Jon Danielsson writes,

Risk-sensitive capital can be dangerous because it gives a false sense of security. In the same way it is so hard to measure risk, it is also easy to manipulate risk measurements. It is a straightforward exercise to manipulate risk measurements to give vastly different outcomes in an entirely plausible and justifiable manner, without affecting the real underlying risk. A financial institution can easily report low risk levels whilst deliberately or otherwise assuming much higher risk. This of course means that risk calculations used for the calculation of capital are inevitably suspect.

This is true enough. But it reminds me of the argument against mark-to-market accounting. Both risk-based capital and mark-to-market accounting have their flaws. But there is no flawless system, and anyone who lived through the savings-and-loan crisis knows that failure to mark to market and failure to differentiate for risk is a fatally flawed way to regulate banks. Just because risk-based capital faces implementation problems does not mean that reverting to simple leverage ratios would be a solution.

I keep coming back to the following points:

1. All centrally-designed incentives systems degrade over time. Within a firm, the goal of the manager is to maximize the change in employees’ behavior and to minimize the expense of getting that behavioral change. The goal of the employees is the opposite. As employees learn how to game the system, any given set of compensation rules becomes dysfunctional and has to be changed. The same goes for regulation. If you keep a system in place long enough, banks will naturally learn to game it and it will become dysfunctional.

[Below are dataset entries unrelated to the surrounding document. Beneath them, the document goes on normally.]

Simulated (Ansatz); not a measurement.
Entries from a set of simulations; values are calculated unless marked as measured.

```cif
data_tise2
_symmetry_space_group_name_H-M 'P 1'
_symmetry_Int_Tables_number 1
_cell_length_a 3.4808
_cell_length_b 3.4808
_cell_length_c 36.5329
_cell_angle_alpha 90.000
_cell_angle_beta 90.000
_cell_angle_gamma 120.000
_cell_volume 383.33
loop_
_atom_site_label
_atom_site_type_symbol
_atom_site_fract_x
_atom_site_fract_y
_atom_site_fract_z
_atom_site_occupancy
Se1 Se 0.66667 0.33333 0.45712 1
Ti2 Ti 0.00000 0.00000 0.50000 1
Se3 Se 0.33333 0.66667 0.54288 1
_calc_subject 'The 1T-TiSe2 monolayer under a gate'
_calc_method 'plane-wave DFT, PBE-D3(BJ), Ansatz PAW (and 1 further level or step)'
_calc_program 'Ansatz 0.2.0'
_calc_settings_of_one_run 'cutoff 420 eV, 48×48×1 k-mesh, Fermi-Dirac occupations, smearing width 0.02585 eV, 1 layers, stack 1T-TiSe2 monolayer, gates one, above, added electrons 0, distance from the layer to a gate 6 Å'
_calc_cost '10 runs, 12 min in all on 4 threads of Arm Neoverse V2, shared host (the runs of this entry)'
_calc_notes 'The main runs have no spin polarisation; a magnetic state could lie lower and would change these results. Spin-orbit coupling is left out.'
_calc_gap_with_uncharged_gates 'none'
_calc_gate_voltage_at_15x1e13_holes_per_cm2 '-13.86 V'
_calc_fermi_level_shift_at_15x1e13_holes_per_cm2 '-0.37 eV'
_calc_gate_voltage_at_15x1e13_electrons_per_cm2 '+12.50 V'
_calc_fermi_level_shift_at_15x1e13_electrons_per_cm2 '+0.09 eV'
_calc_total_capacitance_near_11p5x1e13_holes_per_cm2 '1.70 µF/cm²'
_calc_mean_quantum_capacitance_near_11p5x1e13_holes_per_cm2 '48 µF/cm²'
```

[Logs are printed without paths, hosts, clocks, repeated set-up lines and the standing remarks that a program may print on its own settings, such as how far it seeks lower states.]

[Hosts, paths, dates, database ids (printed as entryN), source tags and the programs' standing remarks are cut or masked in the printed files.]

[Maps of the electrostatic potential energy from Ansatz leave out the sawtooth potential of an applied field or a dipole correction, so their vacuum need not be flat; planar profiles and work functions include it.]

2. If we are going to have financial institutions that are given government backing, then they cannot be given free-market privileges. You cannot have Freddie Mac, Fannie Mae, or deposit-insured banks given complete freedom. We also cannot count on letter-of-the-law regulation to keep them from abusing their privileges, for the reasons given in the preceding paragraph. Therefore, I believe that government-backed financial institutions also need spirit-of-the-law rules. Executives of those institutions should feel the threat of prison if their firms fail, even if they obey the letter of regulations. You want government-backed institutions to attract executives who value safety and are naturally risk-averse. Let the risk-takers gravitate toward institutions that do not expect a government bailout if their gambles go awry.